How does the US Supreme Court make decisions?

The Supreme Court justices vote to determine the outcome of a case. The decision is made when a simple majority (for example, five of the nine justices) agree on a judgment.


Most US Supreme Court cases are heard under the Court's appellate jurisdiction, whereby the issue was initially tried by the lower courts, has exhausted all avenues of appeal below the Supreme Court, and the losing party has petitioned the Supreme Court for a Writ of Certiorari. A petition for a Writ of Certiorari is a formal request that the Court review the final lower court appeal to determine whether questions of constitutional and federal law were interpreted and adjudicated correctly.

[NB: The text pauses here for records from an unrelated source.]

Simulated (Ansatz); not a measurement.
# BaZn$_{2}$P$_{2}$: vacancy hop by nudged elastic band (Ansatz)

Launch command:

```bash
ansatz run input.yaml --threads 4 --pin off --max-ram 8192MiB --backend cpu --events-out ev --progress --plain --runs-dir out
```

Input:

The Supreme Court does not conduct a trial under these circumstances, but reads the case history and lower court opinions, then listens to oral arguments on behalf of the Petitioner and Respondent (similar to a Plaintiff and Defendant) before determining whether the lower court decision was correct (affirmed) or incorrect (reversed). Because this level of appeal requires expert knowledge of constitutional precepts and laws, the nine Justices, alone, vote on the final decision.

Supreme Court cases are discussed in Conference three days after both the Petitioner and Respondent make oral arguments, and are then voted on by the full Court. The Chief Justice's vote carries no more weight than the Associate Justices' votes.

The Court's official decision is made by a simple majority vote of the justices involved in the case. Most often, a majority opinion is one where five or more of the nine Justices agree. If the vote is not unanimous, those in the minority may issue dissenting opinion(s); similarly, Justices who agree with the majority may issue concurring opinions if they wish to add points not covered in the official majority opinion.